An important distinction in assessing residents’ perceived impression on cruise tourism impacts is the number of big ships in port verses the number of passengers, she said. The former, which currently is four ships docked and one at anchor, appears to be the more important focus.

“We asked very specifically about the five-ship limit, recognizing that’s our current capacity,” Pierce said. “It feel a little bit unrealistic to go back in term of port capacity.”

Capping the number of ships means “there is still the opportunity for the industry to go up a little bit on the basis of the (passenger) spaces that are there now,” she said. Putting a limit on passengers, on the other hand, seems arbitrary, and raises questions about how city officials could monitor and enforce such limits.

Questions from business leaders focused primarily on specific problems and remedies, rather than the community’s collective attitude about putting some limits on cruise tourism. One inquiry focused on “confusing” free circulator buses downtown and why the city is struggling to come up with a system that works.

“It seems like historically nobody’s been able to agree on what the circulator is,” Piece acknowledged. She said while a study seeking a practical solution is ongoing “I think there’s also been some concern about private sector competition.”

She added: “We’ve also had this free downtown bus service that doesn’t really operate the way a robust network should operate.”

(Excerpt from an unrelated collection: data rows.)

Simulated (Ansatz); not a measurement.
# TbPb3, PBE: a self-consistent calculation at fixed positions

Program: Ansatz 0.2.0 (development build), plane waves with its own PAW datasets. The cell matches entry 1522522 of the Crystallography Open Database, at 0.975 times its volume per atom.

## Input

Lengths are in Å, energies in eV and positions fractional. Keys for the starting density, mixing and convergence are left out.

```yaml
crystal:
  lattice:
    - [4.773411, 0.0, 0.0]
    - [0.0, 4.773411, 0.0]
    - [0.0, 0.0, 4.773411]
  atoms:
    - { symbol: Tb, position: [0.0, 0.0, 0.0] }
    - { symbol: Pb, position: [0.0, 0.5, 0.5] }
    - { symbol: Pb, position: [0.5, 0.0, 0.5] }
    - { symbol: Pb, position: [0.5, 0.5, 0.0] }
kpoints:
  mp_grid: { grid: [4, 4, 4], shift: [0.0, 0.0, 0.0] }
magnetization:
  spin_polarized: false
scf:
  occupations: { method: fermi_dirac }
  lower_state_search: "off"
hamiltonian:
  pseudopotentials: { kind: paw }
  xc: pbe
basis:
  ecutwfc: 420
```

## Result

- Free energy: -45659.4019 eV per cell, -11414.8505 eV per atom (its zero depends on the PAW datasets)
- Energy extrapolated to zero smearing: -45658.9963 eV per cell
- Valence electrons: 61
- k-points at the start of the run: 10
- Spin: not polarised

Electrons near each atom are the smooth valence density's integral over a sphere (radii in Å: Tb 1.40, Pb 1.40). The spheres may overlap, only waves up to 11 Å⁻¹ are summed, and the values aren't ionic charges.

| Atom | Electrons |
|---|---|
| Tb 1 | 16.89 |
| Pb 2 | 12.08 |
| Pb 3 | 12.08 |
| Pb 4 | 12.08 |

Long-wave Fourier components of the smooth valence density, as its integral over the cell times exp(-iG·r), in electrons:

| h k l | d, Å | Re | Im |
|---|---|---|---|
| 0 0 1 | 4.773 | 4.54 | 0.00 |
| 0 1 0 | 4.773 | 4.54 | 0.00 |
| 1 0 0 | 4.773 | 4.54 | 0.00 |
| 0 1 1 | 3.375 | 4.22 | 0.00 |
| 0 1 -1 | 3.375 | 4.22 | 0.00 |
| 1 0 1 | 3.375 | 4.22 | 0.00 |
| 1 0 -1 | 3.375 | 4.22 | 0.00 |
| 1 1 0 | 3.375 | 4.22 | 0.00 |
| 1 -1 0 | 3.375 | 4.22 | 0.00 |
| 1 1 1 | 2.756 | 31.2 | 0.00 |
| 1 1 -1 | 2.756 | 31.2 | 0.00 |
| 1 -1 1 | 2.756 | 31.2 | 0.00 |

The same concern applies to other deficiencies the city is trying to address, such as the nearest city bus stop to the Mendenhall Glacier being a mile away, which many tourists don’t want to walk both ways and yet can’t take a private shuttle because they’re full with prebooked tour passengers, she said.

“The city is not interested in competing with private transportation operators, but we do want to create a system that works,” Pierce said.